Nominated by daughter, Katelin Bartholet :

She is my mother and she has been with the school district for over 15 years; I know it takes a lot of patience and love to do what she does. She has had a rough couple years, but through everything, she always went to work and made a difference, and is making a difference in so many children’s lives. Some of the things she does with her students that make her stand out like a shiny gem include her extreme caring way with kids and all people, but she always has had a special bond with children. She used to teach pre-school at a private school, Mt. View Christian in Ridgefield, but switched to Battle Ground High School to be closer to us when we were old enough. Kids are always just drawn to her. We always joke that Andy, my youngest nephew, loves to hang out with my mom more than me or his mom. She just has a way that is almost indescribable with kids. She is always frank and honest with the kids. She will tell you how it is and put you in your place in the sternest, nicest way ever. It was always amazing to me that her stern voice was scarier to me than someone yelling at me. She helps out with the reading, writing and math groups, and she is always encouraging and supportive. She goes the extra mile, for example, she called a student’s parent to talk about their science project; she wanted to ensure the student’s parents helped the student, and made sure they understood what the child was to accomplish. Mom’s supervisor, Julie, told me that she goes to presentations and mock trials and takes pictures and sends the pictures to the yearbook person, even though she does not officially work on the yearbook. She is just and unbelievably, amazing person all around.

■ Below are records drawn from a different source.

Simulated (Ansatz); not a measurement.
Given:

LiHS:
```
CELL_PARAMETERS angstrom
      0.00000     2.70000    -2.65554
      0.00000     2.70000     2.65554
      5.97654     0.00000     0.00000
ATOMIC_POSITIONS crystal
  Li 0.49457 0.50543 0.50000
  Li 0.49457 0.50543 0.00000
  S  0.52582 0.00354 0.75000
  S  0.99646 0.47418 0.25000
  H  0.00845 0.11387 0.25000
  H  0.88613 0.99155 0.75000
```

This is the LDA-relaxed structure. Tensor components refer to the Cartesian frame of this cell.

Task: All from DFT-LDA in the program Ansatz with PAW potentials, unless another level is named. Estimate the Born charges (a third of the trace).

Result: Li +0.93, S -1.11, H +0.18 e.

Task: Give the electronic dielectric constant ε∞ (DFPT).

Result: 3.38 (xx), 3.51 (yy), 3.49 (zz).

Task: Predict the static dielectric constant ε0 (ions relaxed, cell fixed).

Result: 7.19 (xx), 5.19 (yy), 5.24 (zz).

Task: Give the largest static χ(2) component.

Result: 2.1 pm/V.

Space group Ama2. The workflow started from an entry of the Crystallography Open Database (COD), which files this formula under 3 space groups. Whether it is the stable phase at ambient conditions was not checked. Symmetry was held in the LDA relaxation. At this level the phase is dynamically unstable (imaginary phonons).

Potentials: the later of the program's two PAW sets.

Congratulations Sandra, from all of us at K103!

What inspired you to become an educator?

When I was 8 or 9, I remember playing school with my younger brother, Dan. He will tell you that he knew how to read when he entered kindergarten because of our “playing school.” As for what inspired me to get into education, I do not know. I think I was born with the “teaching bug”. What I do know is that I have a great love and respect for children. They inspire me. They make me laugh, cry and see the world differently than I had seen it before. I want to be a positive and caring influence and hopefully inspire them to try a little harder, embrace learning and strive to be a great person and role model for those around them. It’s not all about math, reading and language. It’s about life.

What do you like most about teaching?

I enjoy the energy of the students, their imaginations that have no boundaries and the promises that they hold for the future. It sounds corny, but it is true. The days are never the same, the students are all different and each year brings new challenges; some good and some not so good. LOL

What has changed the most since you began your career in education?

What has changed is all the testing that is now required from the government, the use of computers and technology (this is BIG) and the focus that has turned from the student to the educators when it comes to accountability.

What would you like parents to know about your job?

I would like parents to know that I care about their children as individuals. I want to see them accomplish things in their lives and be a contributing member to society. Working as a team (educator to parent or educator to educator) is essential. I believe that every child has a talent or a gift and finding that and getting them to believe in themselves is my ultimate goal. I want parents to know that I truly want what is best for the child and for the person that they will become and develop into overtime. I will ALWAYS be honest with them and treat them with respect but I do expect respect back in return.

Share a favorite story about your years in education.

I have worked with every age since entering the education field. Preschool, high school and middle school, which is where I am now and the stories, are endless. I am sorry but I find this to be the hardest question of all. The preschool stories, all come from their innocents. The high school stories, since I worked with the "at risk" kids, are all about survival and the middle school kids, well, their stories are centered on just figuring out who they are. But, I guess my favorite story to tell is that when I run into a former student, after they have graduated and moved on, they always give me a hug and greet me with respect and kindness. That is a story with a happy ending.